So some big macroscopic feature like orientability would be a problem to assume. Orientability corresponds to something in physical reality, and something that clearly matters for your calculation.
The axiom of choice or whatever set-theoretic assumption corresponds to nothing in physical reality. It doesn't matter if the theorems you are using are right for the situation, because they are obviously all wrong, because they are about symplectic dynamics on a manifold, and physics isn't actually symplectic dynamics on a manifold! The only thing that matters is how easily you can find a good-enough approximation to reality. More foundational assumptions make this easier, and do not impede one's approximation of reality.
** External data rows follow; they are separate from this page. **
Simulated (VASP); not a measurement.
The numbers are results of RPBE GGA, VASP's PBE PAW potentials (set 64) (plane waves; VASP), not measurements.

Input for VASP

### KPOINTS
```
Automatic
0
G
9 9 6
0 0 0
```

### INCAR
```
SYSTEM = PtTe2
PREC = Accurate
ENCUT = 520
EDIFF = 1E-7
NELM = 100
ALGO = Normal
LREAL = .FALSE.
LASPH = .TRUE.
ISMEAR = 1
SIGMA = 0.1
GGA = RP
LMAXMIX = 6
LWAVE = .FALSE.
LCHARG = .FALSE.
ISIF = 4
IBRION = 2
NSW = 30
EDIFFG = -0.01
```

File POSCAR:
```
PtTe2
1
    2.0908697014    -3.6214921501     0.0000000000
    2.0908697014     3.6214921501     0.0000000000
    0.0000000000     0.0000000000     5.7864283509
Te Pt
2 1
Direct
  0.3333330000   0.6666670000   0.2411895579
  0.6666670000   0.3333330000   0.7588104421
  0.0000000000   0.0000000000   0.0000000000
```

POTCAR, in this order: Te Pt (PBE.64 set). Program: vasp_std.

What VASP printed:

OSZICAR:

Note that physicists frequently make arguments that are just plain unambiguously wrong from a mathematical perspective.
I understand your point - it's akin to the Box quote "all models are wrong but some are useful" - when choosing among (false) models, choose the most useful one. However, it is not the case that stronger assumptions are more useful - of course stronger assumptions make the task of proving easier, but the task as a whole includes both proving and also building a system based on the theorems proven.
My primary point is that EY is implying that second-order logic is necessary to work with the integers. People work with the integers without using second-order logic all the time. If he said that he is only introducing second-order logic for convenience in proving and there are certainly other ways of doing it, and that some people (intuitionists and finitists) think that introducing second-order logic is a dubious move, I'd be happy.
My other claim that second-order logic is unphysical and that its unphysicality probably does ripple out to make practical tasks more difficult, is a secondary one. I'm happy to agree that this secondary claim is not mainstream.